Engine designs: Where did they go?

Ha! Ha! Just read a complaint that summer DOW gets quiet and boring.
SO . . . . just why do we all use round, up and down piston; connecting rod connected; crankshaft driving; poppet valve breathing engines, eh?

Because it has evolved out; stood the test of time; and proven to be the best for changing fuels needs; better lubricants, better more precise manufacturing and controls systems.

Search up the wikipedia and read the article on the Knight sleeve valve engine. An American innovation, slowly lost out to better direct mechanical driven poppet valve engines. Not in this article was a late 1980’s effort to revive/update this design with then much better lubricating oil to solve the problem of the moving cylinder sleeve valve from carboning up and sticking. And in high power density applications (like economy cars, racing, aircraft, motor cycles) even with late 20th century computer aided design improved the cylinder filling efficiency of the sleeve valve; it was still less than a modern poppet valve engine filling/purging capability.

And on poppet valve engines - why spring types? Why not ALL “better” desmodromic direct mechanical opening AND closing? Ducati and a few others.
Ahh . . . manufacturing costs. Maintenance costs. More sensitivity to world wide, year around climatic operations.

And then the much vaunted many-less-parts Wankel. I have an automotive training manual from early 1973 that shows a layed out a 150 hp American small block V-8 versus a Mazda bi-rotor 150 hp Wankel engine showing the obvious superiority of less parts, potentially lower manufacturing costs, smaller package and less weight.
Ha! As events have proven that 150 hp was at a cost of a higher grams per/hp/hr in fuel consumtion. Got well proven to be a relative fuel-hog in cars, light trucks, light aircraft, motor cycles and small generators versus equivalent piston engines.
Higher engine produced emissions per hp used too. All of that swept internal surface area heat quenching.
And manufacturing cost are first most related to scale of production. Small lot scale means higher per units costs. It was the 1990’s and forward that the new CNC machining centers made tiny displacement multiple cylinder poppet valved engine an affordable scaled production reality. Not just Formula One dreamers engines anymore.
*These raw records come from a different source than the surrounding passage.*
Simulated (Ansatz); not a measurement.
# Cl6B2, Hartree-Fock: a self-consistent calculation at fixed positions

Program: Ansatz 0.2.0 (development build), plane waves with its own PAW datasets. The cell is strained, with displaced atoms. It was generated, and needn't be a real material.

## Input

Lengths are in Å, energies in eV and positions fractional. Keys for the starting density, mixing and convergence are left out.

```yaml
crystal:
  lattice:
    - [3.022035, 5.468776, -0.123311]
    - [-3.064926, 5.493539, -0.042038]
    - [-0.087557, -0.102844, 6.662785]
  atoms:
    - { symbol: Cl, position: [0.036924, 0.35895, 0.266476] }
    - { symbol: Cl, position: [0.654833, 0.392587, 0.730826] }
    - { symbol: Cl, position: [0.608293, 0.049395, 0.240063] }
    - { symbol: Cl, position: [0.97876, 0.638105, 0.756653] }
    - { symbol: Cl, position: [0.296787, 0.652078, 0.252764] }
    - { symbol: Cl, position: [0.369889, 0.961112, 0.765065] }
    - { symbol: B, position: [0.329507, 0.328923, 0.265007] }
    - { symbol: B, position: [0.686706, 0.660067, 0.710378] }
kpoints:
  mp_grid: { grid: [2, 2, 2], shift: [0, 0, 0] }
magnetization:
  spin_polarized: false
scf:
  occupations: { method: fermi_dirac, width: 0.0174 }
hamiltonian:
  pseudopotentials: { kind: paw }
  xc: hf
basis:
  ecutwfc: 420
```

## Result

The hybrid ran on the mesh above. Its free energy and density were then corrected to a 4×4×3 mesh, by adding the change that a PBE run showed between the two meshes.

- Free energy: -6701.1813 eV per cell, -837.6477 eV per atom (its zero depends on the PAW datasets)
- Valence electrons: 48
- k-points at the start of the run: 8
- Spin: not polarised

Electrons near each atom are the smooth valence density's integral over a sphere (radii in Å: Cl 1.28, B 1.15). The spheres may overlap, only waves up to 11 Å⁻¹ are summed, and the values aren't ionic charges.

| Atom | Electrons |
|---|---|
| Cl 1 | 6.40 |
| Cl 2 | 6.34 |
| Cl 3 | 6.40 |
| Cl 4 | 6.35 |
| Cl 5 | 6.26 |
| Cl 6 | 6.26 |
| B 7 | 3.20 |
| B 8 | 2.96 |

And so, once again Steve Unruh: Just What and the Hell does this have to do about woodgasing??

The side jetted, constricted throat, grate supported wood-char bed, DOWNDRAFT system is the one that has evolved out over a time span of 130+ years and hundreds of designs/designers to be the overall best solution for making engine grade woodgas.
Digging back through my note books from 2007-08 I am actually embarrassed now by my gilding-the-pig better ideas.
More complex, yes. Harder to build, yes. MORE maintenance points, yes. Better?? No.

So, beware the Piped-Piper not-solutions, just because they are new and seem exciting.
Boring, is good, solid, and practical-proven.
tree-farmer Steve Unruh


I heard about the achates power engine earlier this year, I thought it was exciting, as it loop scavenges, no valve train, fuel injected…lots of sound features, opposed pistons should make for a smooth running engine. http://achatespower.com/our-formula/opposed-piston/

I also thought the Federal Mogul new cylinder coating seemed promising, I haven’t found a real example of it yet… could be a bit of awesomeness in it’s applications. http://newatlas.com/federal-mogul-piston-coating/42594/

Oh well back to my exciting job at hand, of sawing used bricks to save a few bucks.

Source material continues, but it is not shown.